The Little House with a Big History
The Roi-Porlier-Tank Cottage...
has an extraordinary rich history in Green Bay, as it was home to a fur trader, schoolmaster, judge
and missionary.
In 1803, a French Canadian fur trader by the name of Joseph Roi built the small cottage along the
west bank of the Fox River directly across from here. Two years later the cottage was sold to Judge
Jacques Porlier. Porlier was the first schoolmaster in the early 1790s and by 1820 had been named chief justice of the Brown County Court.
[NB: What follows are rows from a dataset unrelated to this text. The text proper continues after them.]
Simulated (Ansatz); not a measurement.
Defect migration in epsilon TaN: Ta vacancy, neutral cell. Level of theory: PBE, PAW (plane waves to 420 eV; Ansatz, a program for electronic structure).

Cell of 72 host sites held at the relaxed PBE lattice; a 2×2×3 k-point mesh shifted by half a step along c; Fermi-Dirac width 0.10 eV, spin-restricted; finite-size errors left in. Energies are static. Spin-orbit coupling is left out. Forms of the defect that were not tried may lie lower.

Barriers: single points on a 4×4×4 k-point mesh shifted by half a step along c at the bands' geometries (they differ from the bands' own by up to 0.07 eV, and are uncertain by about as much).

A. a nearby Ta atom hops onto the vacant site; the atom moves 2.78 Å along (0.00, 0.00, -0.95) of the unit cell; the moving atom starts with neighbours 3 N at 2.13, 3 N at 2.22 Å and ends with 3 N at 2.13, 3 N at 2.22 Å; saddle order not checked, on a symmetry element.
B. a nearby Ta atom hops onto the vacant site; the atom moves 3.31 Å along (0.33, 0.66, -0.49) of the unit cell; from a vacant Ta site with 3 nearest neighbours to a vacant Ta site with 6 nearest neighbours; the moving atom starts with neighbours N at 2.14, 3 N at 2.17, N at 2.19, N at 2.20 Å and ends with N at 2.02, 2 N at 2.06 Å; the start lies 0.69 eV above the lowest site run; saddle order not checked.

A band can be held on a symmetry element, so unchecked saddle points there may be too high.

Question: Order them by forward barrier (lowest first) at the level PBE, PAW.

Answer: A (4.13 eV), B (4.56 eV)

Nils Otto Tank was a missionary who led a colony of Moravians to Green Bay in 1850 with his wife, Caroline Louisa Albertina van der Meulen, daughter of a wealthy Dutch clergyman. Upon their arrival, they purchased 969 acres of fertile timberland for the Moravian mission on the west bank of the Fox River, including the parcel of land Joseph Roi's cottage was built on.
The Tanks remodeled the interior of the small cottage and added a wing on each end, for church services and a dining room.
Following a disagreement with Tank about land ownership, most of the Moravian colonists eventually relocated to Ephraim in Door County, and Otto Tank became a Fort Howard business leader with extensive real estate holdings on the west side of the river. Mrs. Tank outlived her husband by 27 years, living in the cottage until 1891.
The cottage, now known as Tank cottage and located at Heritage Hill State Historical Park, is one of the oldest wooden homes in Wisconsin.
Marker can be reached from the intersection of Eliza Street and South Madison Street.